Is the Universe flat, spherical, or shaped like a rubber ducky?
By Varun Vasudeva
Spacetime geometry is a highly unusual thing that physicists have theorized about for decades. Originally, spacetime was thought of to be a flat Euclidean surface; however, Einstein proved this to be partially incorrect, as this flat spacetime exists in conjunction with objects that have properties of mass. This mass, occupying space on the flat surface of spacetime, bends space—and time, but we’ll get to that later on— according to how massive it is. Now, mass can have strange effects on spacetime. An average Sun-sized star would warp spacetime only slightly, whereas a black hole would warp the spacetime in its vicinity in the most unusual ways possible.
The curvature of spacetime due to normal stars and neutron stars is something we’re able to comprehend, but this curvature, when pictured with respect to black holes, starts to raise some problems. A black hole causes what’s known to physicists as a gravitational well on the surface of spacetime. This region is a total mystery to us physically, as nothing can really see past a black hole’s event horizon. Previous articles have discussed the effects of this gravitational well on human beings—“spaghettification” and eventually the transformation into atomic soup—but what usually isn’t discussed is how this gravitational well affects space and time around it.

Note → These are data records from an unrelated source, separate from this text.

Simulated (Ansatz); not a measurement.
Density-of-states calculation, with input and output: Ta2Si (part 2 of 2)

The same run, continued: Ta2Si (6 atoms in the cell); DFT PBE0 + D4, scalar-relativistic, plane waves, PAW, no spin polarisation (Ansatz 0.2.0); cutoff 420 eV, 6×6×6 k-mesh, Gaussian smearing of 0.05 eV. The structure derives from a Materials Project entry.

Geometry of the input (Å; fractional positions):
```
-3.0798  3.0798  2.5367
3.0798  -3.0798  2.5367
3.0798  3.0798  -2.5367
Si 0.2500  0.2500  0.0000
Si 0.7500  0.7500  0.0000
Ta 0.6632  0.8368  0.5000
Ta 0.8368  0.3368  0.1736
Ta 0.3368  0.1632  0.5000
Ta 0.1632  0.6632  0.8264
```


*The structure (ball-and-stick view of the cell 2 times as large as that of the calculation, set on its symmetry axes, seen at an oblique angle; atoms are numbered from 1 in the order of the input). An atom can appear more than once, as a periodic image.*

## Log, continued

Upon transforming a few graphs in funny ways that only physicists can truly understand, there’s reason to infer a number of things about black holes. One of these things is that once an object crosses the event horizon, it can never really escape a black hole’s gravitational pull. This seems like a fairly obvious fact now that people discuss black holes a lot more, however, it’s important to note that even if an external object or rescuer were to travel towards that black hole faster than light, with the intention of saving the first object, it’d still not be possible. Let’s assume the second object was to not just break the speed of light but to accelerate further from it. This would still be unsuccessful as black hole’s pull for the first object would be so unfathomably strong. If we draw a Penrose diagram for an object that crosses a black hole’s event horizon, every possible future line we can draw for that object leads directly into the black hole, leaving no chance of an escape.
Another inference we can draw from a black hole’s spacetime curvature is that it bends time in rather weird ways as well. Graphs reveal yet again (surprise!) that hotly debated topics such as time travel might be possible in the space-time vicinity of a powerful black hole. There is a quantity in astrophysics, known as the spacetime interval. The spacetime interval can be calculated by using the equation:
s2 = x2 – c2t2
Now, this might look like absolute rubbish to you, but the spacetime interval is very useful for one simple but powerful thing: it always remains the same for objects. For example, if you observe a sequence of events ABC and your friend observes the same in the order CAB, you will disagree on the sequence you saw those events occur in. However, you will always agree on the spacetime interval of those events occurring. Using this principle, we could say that the spacetime interval for objects in normal spacetime is fixed and a sequence of events occurs in the same manner. But black holes beg to differ. As far as these astrophysical behemoths are concerned, their spacetime curvature flips every aspect of the spacetime interval, leaving opportunities for time travel open to exploration.
It goes without saying, however, that being in the immediate surrounding of a supermassive black hole would most probably mean an imminent and painful demise, so we don’t suggest you try and do that to redo a review you flunked.